Input (0, 10, 'A'), (5, 20, 'B')
-> Output (0, 4, {'A'}), (5, 10, {'A', 'B'}), (11, 20, {'B'})
explanation: same as above.
Input (0, 10, 'A'), (5, 10, 'A')
-> Output (0, 10, {'A'})
, explanation: boxes 0 to 10 have 'A'
, the second triplet adds no new information and is garbage, discard it.
My current code that produces correct output for some test cases but raises KeyError
for others:
import random
from collections import defaultdict
from typing import Any, List, Tuple
def get_nodes(ranges: List[Tuple[int, int, Any]]) -> List[Tuple[int, int, Any]]:
nodes = []
for ini, fin, data in ranges:
nodes.extend([(ini, False, data), (fin, True, data)])
return sorted(nodes)
def combine_gen(ranges):
nodes = get_nodes(ranges)
stack = set()
actions = []
for node, end, data in nodes:
if not end:
if (action := (data not in stack)):
if stack and start < node:
yield start, node - 1, stack.copy()
stack.add(data)
start = node
actions.append(action)
elif actions.pop(-1):
if start <= node:
yield start, node, stack.copy()
start = node + 1
stack.remove(data)
def merge(segments):
start, end, data = next(segments)
for start2, end2, data2 in segments:
if end + 1 == start2 and data == data2:
end = end2
else:
yield start, end, data
start, end, data = start2, end2, data2
yield start, end, data
def combine(ranges):
return list(merge(combine_gen(ranges)))
It produces correct output for the following test cases:
sample1 = [(0, 20, 'A'), (10, 40, 'B'), (32, 50, 'C'), (40, 50, 'D'), (45, 50, 'E'), (70, 80, 'F'), (90, 100, 'G'), (95, 120, 'H'), (131, 140, 'I'), (140, 150, 'J')]
sample2 = [(0, 10, 'A'), (0, 1, 'B'), (2, 5, 'C'), (3, 4, 'C'), (6, 7, 'C'), (8, 8, 'D'), (110, 150, 'E'), (250, 300, 'C'), (256, 270, 'D'), (295, 300, 'E'), (500, 600, 'F')]
sample3 = [(0, 100, 'A'), (10, 25, 'B'), (15, 25, 'C'), (20, 25, 'D'), (30, 50, 'E'), (40, 50, 'F'), (60, 80, 'G'), (150, 180, 'H')]
sample4 = [(0, 16, 'red'), (0, 4, 'green'), (2, 9, 'blue'), (2, 7, 'cyan'), (4, 9, 'purple'), (6, 8, 'magenta'), (9, 14, 'yellow'), (11, 13, 'orange'), (18, 21, 'green'), (22, 25, 'green')]
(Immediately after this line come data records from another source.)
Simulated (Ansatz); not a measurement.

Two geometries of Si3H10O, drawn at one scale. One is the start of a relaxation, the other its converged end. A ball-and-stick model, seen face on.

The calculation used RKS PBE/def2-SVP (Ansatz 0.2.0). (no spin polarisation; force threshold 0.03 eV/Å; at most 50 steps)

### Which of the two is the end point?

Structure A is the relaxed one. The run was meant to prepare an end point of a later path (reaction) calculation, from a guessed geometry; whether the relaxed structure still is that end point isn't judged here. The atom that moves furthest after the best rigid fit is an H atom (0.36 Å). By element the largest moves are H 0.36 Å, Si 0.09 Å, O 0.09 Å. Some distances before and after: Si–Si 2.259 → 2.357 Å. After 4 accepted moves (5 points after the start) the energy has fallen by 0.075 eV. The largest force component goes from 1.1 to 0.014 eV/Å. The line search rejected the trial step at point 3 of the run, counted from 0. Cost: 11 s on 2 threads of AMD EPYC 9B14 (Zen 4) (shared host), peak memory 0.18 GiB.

I won't include the expected output for them here, run my code and you will find out what the outputs are, the outputs are correct.
I have written a function to make test cases and a guaranteed correct but inefficient solution, and my efficient code raises KeyError
when fed machine generated inputs.
def make_generic_case(num, lim, dat):
ranges = []
for _ in range(num):
start = random.randrange(lim)
end = random.randrange(lim)
if start > end:
start, end = end, start
ranges.append([start, end, random.randrange(dat)])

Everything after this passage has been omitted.